Byron / dua-cli

View disk space usage and delete unwanted data, fast.
https://lib.rs/crates/dua-cli
MIT License
3.67k stars 102 forks source link

performance: dua-cli full scan takes way longer than gdu #223

Closed glowinthedark closed 5 months ago

glowinthedark commented 5 months ago

Directory scanning with dua i /some/folder takes orders of magnitude longer compared to gdu even when setting -t <some-number-bigger-than-number-of-cpu-cores>.

Didn't do any proper benchmarks, but just an example, while dua shows progress info with number of scanned files around 64k gdu in the same time on the same folder reaches around 300k+ files. dua-cli takes minutes longer to complete a full scan.

The huge speed difference has been observed with APFS (macos), HFS+ (macos), exFat (macos, linux), EXT4 (Linux with both armv7/arm64 and intel cpu's).

Note: dua-cli is still as fast or faster than ncdu, so apparently it's gdu that does some serious optimizations to speed up the scan. On macos APFS gdu full scan takes less time than calling ootb Apple's Finder Get Info on the same folder.

Byron commented 5 months ago

Thanks for reporting!

Can you try to use hyperfine and see the impact of the thread-count on performance? Note that I threw in pdu as well as it usually is the fastest way to iterate.

root=<path-to-measure>
hyperfine -N -w1 -M2 "gdu $root" "dua -t1 $root" "dua -t2 $root" "dua -t4 $root" "dua -t8 $root" "pdu $root"

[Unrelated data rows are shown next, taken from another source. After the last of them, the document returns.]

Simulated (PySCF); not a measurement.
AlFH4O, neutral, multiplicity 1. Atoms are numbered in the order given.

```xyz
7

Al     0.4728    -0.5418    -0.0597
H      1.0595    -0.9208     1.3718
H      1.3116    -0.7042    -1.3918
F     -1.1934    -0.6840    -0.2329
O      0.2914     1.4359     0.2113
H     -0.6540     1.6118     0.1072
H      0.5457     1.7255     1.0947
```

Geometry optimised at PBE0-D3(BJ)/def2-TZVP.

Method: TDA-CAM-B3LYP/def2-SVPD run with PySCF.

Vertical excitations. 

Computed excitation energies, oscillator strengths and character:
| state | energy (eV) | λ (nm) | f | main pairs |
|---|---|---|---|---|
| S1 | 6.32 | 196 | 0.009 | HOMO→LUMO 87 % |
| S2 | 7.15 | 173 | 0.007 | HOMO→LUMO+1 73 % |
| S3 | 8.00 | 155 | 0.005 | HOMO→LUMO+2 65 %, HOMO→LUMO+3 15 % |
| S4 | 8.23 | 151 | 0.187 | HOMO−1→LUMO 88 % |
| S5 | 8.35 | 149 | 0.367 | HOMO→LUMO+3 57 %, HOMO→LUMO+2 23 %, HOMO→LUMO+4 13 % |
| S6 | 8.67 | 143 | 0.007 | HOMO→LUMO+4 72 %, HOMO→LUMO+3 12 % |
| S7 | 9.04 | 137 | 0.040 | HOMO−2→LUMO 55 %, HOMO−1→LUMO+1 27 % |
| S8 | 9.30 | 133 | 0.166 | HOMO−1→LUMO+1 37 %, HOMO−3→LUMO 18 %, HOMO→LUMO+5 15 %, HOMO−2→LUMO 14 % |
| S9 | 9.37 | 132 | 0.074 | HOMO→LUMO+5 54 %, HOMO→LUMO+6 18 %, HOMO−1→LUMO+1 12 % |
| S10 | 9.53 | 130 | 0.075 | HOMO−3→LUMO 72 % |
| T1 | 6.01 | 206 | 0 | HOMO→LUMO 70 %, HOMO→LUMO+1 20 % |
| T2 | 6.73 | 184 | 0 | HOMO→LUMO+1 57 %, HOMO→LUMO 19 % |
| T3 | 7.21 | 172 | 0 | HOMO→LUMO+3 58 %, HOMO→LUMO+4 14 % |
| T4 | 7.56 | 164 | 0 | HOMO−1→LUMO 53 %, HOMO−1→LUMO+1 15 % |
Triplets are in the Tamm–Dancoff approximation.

The theory is that dua uses too many threads which can actually hurt performance on MacOS, and I noticed that 3 to 4 threads is usually giving the best performance. Maybe there is a number that is bringing it closer to gdu. Lastly, pdu is typically faster than dua and I'd expect it to be as fast as gdu or faster. Please note that it has flags for thread-counts as well, in case you want to dive deeper if the results are interesting. Also note that this uses the non-interactive version of dua which uses the same traversal engine under the hood.

glowinthedark commented 5 months ago

@Byron

hyperfine results

linux arm64 ext4 (772.98 GiB total, HDD)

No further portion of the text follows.